Today’s game pits the top-ranked Red (30-4-1, 19-2-1 ECAC) against the No. 3 Wildcats (27-7-6, 15-5-4 Hockey East) in a rematch of last season’s contest in Worcester, Mass. In that game, UNH controlled the style of play for the first period, creating a fast-paced tempo that moved Cornell away from its typical grinding style. After one frame, New Hampshire held a 3-2 lead, which the Red evened with a goal in the third. However, the Wildcats’ Jim Abbott was able to net the eventual gamewinner with 2:39 remaining.

The loss has lingered in the players’ minds for an entire calendar cycle, but it hasn’t changed their approach to today’s game.

“It doesn’t really matter, last year; we have come here with a goal and it doesn’t really matter,” said senior co-captain Doug Murray. “Playing UNH is a little more motivating, but our guys would be motivated no matter who it is.”

After the win over Cornell last year, New Hampshire fell flat in the semifinal, letting Maine skate away with a 7-2 win. That loss has been a motivator for the Wildcats over the past year, and they are anxious for another shot at a national semifinal.

“Last year’s semifinal game was very disappointing for us,” said UNH goalie Mike Ayers. “There is still a lot of work for us to do here.”

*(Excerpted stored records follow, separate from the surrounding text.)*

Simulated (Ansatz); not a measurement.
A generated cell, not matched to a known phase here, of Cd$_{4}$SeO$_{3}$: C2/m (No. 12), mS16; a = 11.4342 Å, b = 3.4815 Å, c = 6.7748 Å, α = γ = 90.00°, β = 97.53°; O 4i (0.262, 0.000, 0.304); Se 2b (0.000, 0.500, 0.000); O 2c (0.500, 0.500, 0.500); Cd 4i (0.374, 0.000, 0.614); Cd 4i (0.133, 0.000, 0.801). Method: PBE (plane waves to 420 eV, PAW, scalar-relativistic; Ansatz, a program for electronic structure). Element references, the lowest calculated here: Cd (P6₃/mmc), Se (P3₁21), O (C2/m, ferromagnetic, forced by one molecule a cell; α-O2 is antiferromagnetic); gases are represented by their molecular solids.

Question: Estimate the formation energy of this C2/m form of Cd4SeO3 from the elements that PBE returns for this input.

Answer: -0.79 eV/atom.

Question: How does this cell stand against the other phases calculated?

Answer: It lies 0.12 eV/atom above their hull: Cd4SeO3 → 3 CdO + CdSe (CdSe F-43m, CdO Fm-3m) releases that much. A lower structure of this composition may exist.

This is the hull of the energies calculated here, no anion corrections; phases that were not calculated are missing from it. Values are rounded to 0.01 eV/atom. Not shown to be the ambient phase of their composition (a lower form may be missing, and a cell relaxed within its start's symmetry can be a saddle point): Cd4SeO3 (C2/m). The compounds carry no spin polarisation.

On the way to the Frozen Four, the Red has compiled 30 wins, the highest total in school history. That figure eclipsed the previous mark of 29, which was set by the undefeated, untied team of 1970. That ’70 team was also the last Red squad to hang a national title banner in Lynah Rink.

Head coach Mike Schafer’s ’86 team, which is well-versed in the lore of Cornell hockey, knows about the feats of that team as well as those of the 1980 team, the last Red team to make it to the Frozen Four. This year’s edition is anxious to join those squads as one of the best in the program’s history.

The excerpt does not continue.